Christmas celebrations abound at Mooseheart

As they sang, toward the end of their Christmas play Dec. 9, Mooseheart's elementary students belted out these words:

“It's about peace, it's about joy; it's about every girl and boy.

It's about family, it's about caring; it's about people giving and sharing.

It's about peace, it's about joy, it's about love.”

While those lyrics form the capstone of the play, “Melton, the Warm-Hearted Snowman,” they also operate as the central theme to so much of what is happening at Mooseheart in the weeks leading to Christmas.

The Holiday Lights display continues every night from 6 to 10 p.m. and as of Dec. 13, more than 1,500 cars have toured the 1.8-mile loop and viewed the 80-plus displays in the inaugural display, according to Mooseheart Executive Director Scott Hart.

“One of the really nice things is the number of families who are coming to Mooseheart where they're telling us it's their first time on campus,” Hart said. “One of the true blessings of the Holiday Lights is that we are able to allow people from our local communities to see Mooseheart and to learn how and why we care for children in-need.”
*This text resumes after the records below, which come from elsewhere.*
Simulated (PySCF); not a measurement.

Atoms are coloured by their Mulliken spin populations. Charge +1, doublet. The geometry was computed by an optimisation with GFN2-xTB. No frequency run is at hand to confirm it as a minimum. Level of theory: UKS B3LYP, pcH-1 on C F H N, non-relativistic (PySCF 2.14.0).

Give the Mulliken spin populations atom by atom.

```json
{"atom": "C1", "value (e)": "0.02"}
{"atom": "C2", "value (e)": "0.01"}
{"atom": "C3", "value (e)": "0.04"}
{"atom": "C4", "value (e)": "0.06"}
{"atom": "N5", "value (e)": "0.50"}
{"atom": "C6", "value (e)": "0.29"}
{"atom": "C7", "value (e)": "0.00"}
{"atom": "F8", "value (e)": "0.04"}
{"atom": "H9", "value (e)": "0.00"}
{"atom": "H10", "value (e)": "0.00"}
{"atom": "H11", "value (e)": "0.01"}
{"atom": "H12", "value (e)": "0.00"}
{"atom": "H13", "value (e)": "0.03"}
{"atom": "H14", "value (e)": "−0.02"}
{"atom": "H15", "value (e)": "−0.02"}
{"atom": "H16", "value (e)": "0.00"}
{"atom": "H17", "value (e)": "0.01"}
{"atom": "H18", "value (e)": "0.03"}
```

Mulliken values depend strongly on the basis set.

The Holiday Lights display continues through Jan. 1. The cost is $10 per car. Some displays have 3-D enhancements and glasses to view the 3-D displays are just an additional $1 per pair. Entry to the display is from the campus' main entrance on Route 31, just south of Batavia and north of North Aurora.

“It's heartwarming to hear comments from families who have never been here who are telling us that this is a new holiday tradition for them,” Hart said. “It's a chance to bring families together, provide good entertainment and get everyone in the Christmas spirit.”

The Holiday Lights display is part of a process of increasing awareness of the campus within its surrounding communities begun last summer with the visit of the Carson & Barnes Circus to campus. Hart said an areawide Easter egg hunt is planned this spring.

“Our goal is to make sure that our neighbors, who are residents in Aurora, North Aurora as well as Batavia, Geneva and St. Charles, know and understand a little better what Mooseheart is and the children we serve,” Hart said.

A certain segment of St. Charles' population has a long-standing relationship with Mooseheart. For the eighth year, the woodworking students at St. Charles East are participating in the “Saints Helping Santa” program. The students work all autumn on handmade wooden pieces of art and then sell them at auction. For the seventh year, the proceeds of that auction are used to provide Christmas presents for Mooseheart's students.

That auction took place Dec. 14 at St. Charles East High School and the gifts were delivered on Dec. 17.

“We have been blessed for close to 10 years by the efforts of the St. Charles East students,” Hart said. “Every year, you say there's no way the students could outdo themselves. But when you look at the craftsmanship and the items they make, the fact is that it's always outstanding.”

Area residents who attend the auction bids on the items. After the gifts are purchased, the woodworking students travel with Santa to Mooseheart and, as true elves should, hand those gifts to Mooseheart's elementary students.

“That's the really neat part of the relationship,” Hart said. “Those students who put their time in during this first part of the year, have an opportunity to travel to Mooseheart. Students who start as freshmen and put in their time and efforts in the program for four years, have the opportunity to come here for four times.”

Those efforts are best-appreciated by the ones receiving the presents, Hart said.

“We do this in our library,” he said. “The kids come around the corner and see Santa there and they get excited. Then they sit and wait for their name to be called, and they come and sit on Santa's lap and receive a gift that they asked for. That's a child's Christmas dream right there.”

On Dec. 16, the Mooseheart Band performed its annual Christmas concert. All levels of the school's band program performed as well the school's choir.

“This is, by far, the biggest event of the year for the band,” Hart said. “They always want to put their best foot forward, but this is a time when they really want to shine. The beginning band students will have a chance to play and then the band and the choir take center stage.”

Founded in 1913, Mooseheart is supported completely through private donations the great majority of which come from the 1.1 million men and women of the Moose fraternal organization, in more than 1,700 Lodges and 1,600 Chapters located throughout the U.S., Canada, Great Britain and Bermuda. Moose International headquarters is located on the Mooseheart campus.

Since its founding, Mooseheart has operated a complete, accredited kindergarten-through-high-school academic program, plus art, music, vocational training and interscholastic sports. It is an extremely nurturing and student-tailored program, with an average student-teacher ratio of 12 to 1.

Mooseheart students who complete their studies with a 3.0 GPA or better with 4.0 equals A are eligible for up to five years of annually renewable scholarship funding, covering tuition, room and board in an amount comparable to that required for an in-state student at an Illinois public university.

Mooseheart is currently home to roughly 230 students, ranging in age from preschoolers to high school seniors. Applications for admission to Mooseheart are considered from any family whose children are, for whatever reason, lacking a stable home environment.